Archive for the 'propellane' Category

Structure of the propellane radical cation

Here’s a real tour de force study combining exciting experiments with detailed computations. It’s a look at the radical cation of propellane performed by Bally and Williams.1 This paper has been nicely reviewed by Hiberty.2

Propellane 1, whose bridgehead-bridgehead bond has been a topic of an earlier post, has a HOMO that is largely outside of the bridgehead-bridgehead region. Thus, loss of an electron to form the radical cation 1.+ seems unlikely to lead to any significant geometrical change. However, the ESR of the radical cation of propellane shows two types of hydrogens, one type of four hydrogens and a second type of two hydrogens. This is incompatible with a D3h structure similar to that of 1. Furthermore, loss of an electron from dimethylenecyclopropane 2 leads to a species whose ESR is nearly identical to that of the radical cation of propellane. Analysis of the ESR suggests that the radical actually produced is 3.+.

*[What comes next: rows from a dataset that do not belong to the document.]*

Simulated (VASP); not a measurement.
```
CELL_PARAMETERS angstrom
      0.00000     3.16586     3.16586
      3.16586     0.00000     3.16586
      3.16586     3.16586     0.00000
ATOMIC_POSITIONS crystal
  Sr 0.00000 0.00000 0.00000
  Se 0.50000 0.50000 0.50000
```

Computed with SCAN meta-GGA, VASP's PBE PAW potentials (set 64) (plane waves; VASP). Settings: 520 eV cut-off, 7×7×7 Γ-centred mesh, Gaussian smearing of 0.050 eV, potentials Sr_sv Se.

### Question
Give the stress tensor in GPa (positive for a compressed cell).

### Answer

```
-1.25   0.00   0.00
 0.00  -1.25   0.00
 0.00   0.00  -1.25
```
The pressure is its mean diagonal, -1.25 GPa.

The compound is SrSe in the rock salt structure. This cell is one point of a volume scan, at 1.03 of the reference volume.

CCSD(T)/cc-pVTZ//B3LYP/6-31G* computations were performed to try to discern a mechanism for this rearrangement. The D3h structure of 1.+ is a local energy minimum with most computational methods, though not with B3LYP, where it is a TS connecting mirror image C2 structures. Breaking symmetry to C2 leads to a TS (TS1) for cleaving one of the C-Cbridgehead bonds. This TS is only 1.15 kcal mol-1 above 1.+, and leads to 4.+, 7.38 kcal mol-1 below 1.+. Cleavage of a second C-Cbridgehead bond passes through TS2, with a barrier from 4.+ of only 2.89 kcal mol-1. This leads to 2.+. Lastly, cleavage of a third C-Cbridgehead bond through TS3, with a barrier of only 2.09 kcal mol-1 above 2.+, leads to 3.+, overall 30.4 kcal mol-1 exothermic from 1.+. The structures of these critical points are shown in Figure 1. Quite a neat little pathway – three sequential bond ruptures without ever cleaving what was the weakest bond in the original compound (the bridgehead-bridgehead bond)!

1.+
0.0

TS1
+1.15

4.+
-7.38

TS2
-4.49

2.+
-24.54

TS3
-22.45

3.+
-30.41

 

Table 1. B3LYP/6-31G* optimized critical points on the pathway of 1.+ to 3.+.
Relative energies in kcal mol-1

The cool part of this is why the barrier is so small leading out of 1.+ – vibronic coupling via Cs distortion of 1.+ with its first excited state leads to an energy lowering of this pathway. This sort of vibronic coupling had in fact been implicated by Heilbronner and Wiberg3 in arguing the photoelectron spectrum of 1.

References

(1) Müller, B.; Bally, T.; Pappas, R.; Williams, F., "Spectroscopic and Computational Studies on the Rearrangement of Ionized [1.1.1]Propellane and Some of its Valence Isomers: The Key Role of Vibronic Coupling," J. Am. Chem. Soc. 2010, 132, 14649-14660, DOI: 10.1021/ja106024y

(2) Hiberty, P. C., "Vibronic coupling: Cage-breaking cascade," Nat. Chem. 2011, 3, 96-97, DOI: 10.1038/nchem.971

(3) Honegger, E.; Huber, H.; Heilbronner, E.; Dailey, W. P.; Wiberg, K. B., "The PE spectrum of [1.1.1]propellane: evidence for a non-bonding MO?," J. Am. Chem. Soc., 1985, 107, 7172-7174, DOI: 10.1021/ja00310a068

InChI

1: InChI=1/C5H6/c1-4-2-5(1,4)3-4/h1-3H2
InChIKey=ZTXSPLGEGCABFL-UHFFFAOYAJ

2: InChI=1/C5H6/c1-4-3-5(4)2/h1-3H2
InChIKey=ZNKWTJLYBOAVHI-UHFFFAOYAT

3.+: InChI=1/C5H6/c1-4-5(2)3/h1-3H2/q+1
InChIKey=BVWPXIKADZQKEJ-UHFFFAOYAU

propellane Steven Bachrach 23 Feb 2011 No Comments

Propellane

The nature of the bridgehead-bridgehead bond in [1.1.1]propellane 1 poses an interesting quandary. The bond involves two inverted carbon atoms, whose hybrids should point away from each other. The internuclear region has in fact much less electron density than for an ordinary C-C bond. Nonetheless, the molecule is stable and the C-C bond is estimated to have a strength of about 6 kcal mol-1.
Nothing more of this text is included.